As Hargreaves Lansdown analyst Keith Bowman tells just-food: “Wal-Mart appear to have gone for a safe and trusted pair of hands.”
Clarke’s promotion also seems to confirm that Wal-Mart’s top brass is confident that its UK arm is on the right strategic track.
Certainly, Asda is one of Wal-Mart’s most profitable international operations. However, concerns over slowing sales growth and declining market share have hounded the UK supermarket group of late.
For the 12 weeks to 18 April, Asda’s 2.5% revenue growth was behind Morrison at 6.6%, Sainsbury 4.1% and Tesco‘s 3.7%, according to Kantar Worldpanel data.
The company also saw its market share dip slightly – falling to 16.9% from 17% a year earlier – while all three of its major rivals were able to grow share during the period.
Kantar claims that Asda’s fortunes have soured because UK consumers are returning to premium products as the country moves out of recession and confidence returns.

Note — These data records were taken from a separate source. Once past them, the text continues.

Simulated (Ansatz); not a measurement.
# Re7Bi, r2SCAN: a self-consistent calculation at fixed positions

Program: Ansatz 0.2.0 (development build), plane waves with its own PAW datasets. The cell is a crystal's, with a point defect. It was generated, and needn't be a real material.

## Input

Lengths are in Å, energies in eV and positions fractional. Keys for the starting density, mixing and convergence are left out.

“We’re seeing a sustained return to premium buying behaviour, which does not support Asda’s ‘value’ proposition,” Edward Garner, communications director for Kantar Worldpanel, suggests.
Asda has responded by switching its focus from deep discounting and promotions to offering every day low prices and, last month, Asda launched a “cast-iron promise” that consumers will not find their shopping cheaper elsewhere.
However, this EDLP focus could prove a challenge given the promotional nature of the market, RBS analyst Justin Scarborough warns.
“The EDLP focus may be the right thing but while everyone is still promoting strongly and while consumers still search for offers, then Asda has little choice in my opinion but to join in.”
At a recent investor day, management also outlined plans to consolidate Asda’s position as the country’s number two food retailer and number one in non-food.
The company said that it would open 100 smaller supermarkets and improve its online retail offering over the next five years in a bid to become a stronger multi-channel and multi-format retailer.
In this way, Asda management suggested that it expects to generate sales “ahead of the market” between now and 2015.
Given Asda’s detailed plan to drive growth over the next five years, the internal appointment of Clarke suggests that we are unlikely to see any significant shift in the company’s strategic direction, at least in the near-term.
In naming Clarke as CEO, Wal-Mart has sent a clear signal of its confidence in Asda’s prospects and the ability of the existing management team to deliver on its promises.